Description: The licensee determined that the root cause of the event was inadequate PM work instructions associated with the main transformer potential device. The PM

contained inadequate guidance on replacing the insulating grease and the tightening of the connectors. In addition, the PM specified the use of an incorrect insulating grease.

Improper completion of these tasks had a direct result on the ability of the connection circuit to create a ground fault.
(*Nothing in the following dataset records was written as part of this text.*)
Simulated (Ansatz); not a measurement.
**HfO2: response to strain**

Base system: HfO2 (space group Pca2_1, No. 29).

Risk Analysis: The inspectors determined this finding was more than minor because it resulted in an upset in plant stability by causing a reactor trip. While the finding resulted in an actual trip, the inspectors determined that the finding did not contribute to the likelihood of a primary or secondary system LOCA initiator, did not contribute to a loss of mitigation equipment functions, and did not increase the likelihood of a fire or internal/external flood. Thus, the finding was screened as Green (very low safety significance). This issue is in the licensees corrective action program as PER 03-004747-000.

Enforcement: No violation of regulatory requirements occurred. The inspectors determined that the finding did not represent a noncompliance because it occurred on nonsafety-related secondary plant equipment. Therefore, it is identified as Finding 50-390/2003-02-03, Inadequate Preventative Maintenance of C-phase Main Transformer Potential Device

.2 (Closed) Licensee Event Report (LER) 50-390/2002-005, Loss of Offsite Power Due to a Fire at the Watts Bar Hydroelectric Generating Plant (WBH)

On September 27, 2002, a fire at the WBH resulted in the loss of both preferred offsite power lines to the Watts Bar Nuclear Plant (WBNP). A special inspection team was established by NRC Region II management using the guidance contained in Management Directive 8.3, NRC Incident Investigation Program. The results of that inspection are documented in Special Inspection Report 50-390/02-07. The LER was reviewed by the inspectors and was found to contain no additional information related to the WBH fire. No findings of significance were identified. This LER is closed.

4OA5 Other Activities Unit 2 Layup Inspection (IP 92050)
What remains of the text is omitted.